Its possible it would have the same issue.

At minimum a Scrap engine will need a top end rebuild.

Maybe even bearings.

Probably worth ripping it apart. anyway lol
 
I'd be careful when purchasing from a scrapper.

Its possible it would have the same issue.

At minimum a Scrap engine will need a top end rebuild.

Maybe even bearings.

Probably worth ripping it apart. anyway lol

Yeah, I agree, the engine I am looking at is a 100K miler but does have an LPG kit which from what I read the theory is that it's a bit better on the engine as it runs at a lower temperature. They do offer a 30 day guarantee that the engine is good so I will only have lost time if it does turn out to be a bad engine.

I did the same for the K series turbo that's in the Freelander, new HG and bolts before it went in and it's done 15k miles at reasonable level of boost and not gone pop....yet!

I don't really have the right conditions in my garage yet for a clean workshop environment. it's very dilapidated!
 
Yeah, I agree, the engine I am looking at is a 100K miler but does have an LPG kit which from what I read the theory is that it's a bit better on the engine as it runs at a lower temperature. They do offer a 30 day guarantee that the engine is good so I will only have lost time if it does turn out to be a bad engine.
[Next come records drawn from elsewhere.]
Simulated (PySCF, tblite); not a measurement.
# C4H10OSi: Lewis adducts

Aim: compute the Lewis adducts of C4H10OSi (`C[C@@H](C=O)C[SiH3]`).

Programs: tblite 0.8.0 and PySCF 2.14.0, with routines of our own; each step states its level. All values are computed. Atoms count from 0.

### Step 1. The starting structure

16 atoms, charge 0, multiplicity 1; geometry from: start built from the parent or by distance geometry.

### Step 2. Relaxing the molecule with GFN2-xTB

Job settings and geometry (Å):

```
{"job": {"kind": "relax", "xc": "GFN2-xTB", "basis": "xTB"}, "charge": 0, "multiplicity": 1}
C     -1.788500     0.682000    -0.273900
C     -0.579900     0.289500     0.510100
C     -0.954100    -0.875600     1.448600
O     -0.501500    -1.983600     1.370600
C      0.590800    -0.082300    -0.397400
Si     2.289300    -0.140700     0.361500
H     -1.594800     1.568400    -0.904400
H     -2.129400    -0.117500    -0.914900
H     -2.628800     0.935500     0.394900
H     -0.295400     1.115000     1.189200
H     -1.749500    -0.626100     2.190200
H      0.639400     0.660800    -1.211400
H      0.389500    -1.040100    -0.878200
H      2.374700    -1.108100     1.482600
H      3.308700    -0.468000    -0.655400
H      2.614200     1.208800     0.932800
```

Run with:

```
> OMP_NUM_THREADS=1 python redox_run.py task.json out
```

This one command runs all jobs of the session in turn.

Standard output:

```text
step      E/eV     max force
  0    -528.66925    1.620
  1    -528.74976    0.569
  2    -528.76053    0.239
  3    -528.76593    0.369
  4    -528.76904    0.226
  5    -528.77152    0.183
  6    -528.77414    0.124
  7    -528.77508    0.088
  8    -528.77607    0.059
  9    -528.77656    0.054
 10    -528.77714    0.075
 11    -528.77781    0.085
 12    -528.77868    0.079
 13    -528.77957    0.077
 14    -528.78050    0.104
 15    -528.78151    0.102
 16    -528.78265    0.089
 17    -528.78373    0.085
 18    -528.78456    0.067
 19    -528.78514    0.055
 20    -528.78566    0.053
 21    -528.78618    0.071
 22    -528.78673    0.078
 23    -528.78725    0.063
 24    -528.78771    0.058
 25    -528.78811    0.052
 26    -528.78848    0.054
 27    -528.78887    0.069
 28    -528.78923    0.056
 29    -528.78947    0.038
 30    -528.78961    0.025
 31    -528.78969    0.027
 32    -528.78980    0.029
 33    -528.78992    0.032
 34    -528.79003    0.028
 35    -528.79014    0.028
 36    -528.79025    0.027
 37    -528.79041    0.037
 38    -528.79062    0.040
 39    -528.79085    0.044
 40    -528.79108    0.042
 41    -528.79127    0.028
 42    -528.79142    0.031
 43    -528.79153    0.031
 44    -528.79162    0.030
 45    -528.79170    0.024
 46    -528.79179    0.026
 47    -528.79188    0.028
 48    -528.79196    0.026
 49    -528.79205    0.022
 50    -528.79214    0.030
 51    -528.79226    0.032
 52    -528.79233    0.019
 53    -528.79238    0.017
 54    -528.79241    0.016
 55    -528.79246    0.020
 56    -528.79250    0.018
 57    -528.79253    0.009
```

I did the same for the K series turbo that's in the Freelander, new HG and bolts before it went in and it's done 15k miles at reasonable level of boost and not gone pop....yet!

I don't really have the right conditions in my garage yet for a clean workshop environment. it's very dilapidated!

LPG burns cleaner and is on par with pez the Clororific ratio of gas is lower than Pez etc etc.

Bung it in and see what happens, if you have a 30day warranty then go for it,
 
LPG burns cleaner and is on par with pez the Clororific ratio of gas is lower than Pez etc etc.

Bung it in and see what happens, if you have a 30day warranty then go for it,

I have the same reservations as you, believe me! :D

Am I right in thinking that the 4.0 and 4.6 is just different heads? I'm just thinking about If I'm going to take it apart and do the top end then I could broaden my search out to 4.6 and 4.0 blocks.

If I was to get top hat liners, is it a simple case of just taking it to a engine machine shop and getting them to countersink the block to take the liners? The channels themselves will obviously need some kind of repair?
 
I have the same reservations as you, believe me! :D

Am I right in thinking that the 4.0 and 4.6 is just different heads? I'm just thinking about If I'm going to take it apart and do the top end then I could broaden my search out to 4.6 and 4.0 blocks.

If I was to get top hat liners, is it a simple case of just taking it to a engine machine shop and getting them to countersink the block to take the liners? The channels themselves will obviously need some kind of repair?

4.0 and 4.6 Thor heads are the same.

The 4.6 is just a stroked 4.0.

The standard liners will have to bored out and the Top hats pressed in.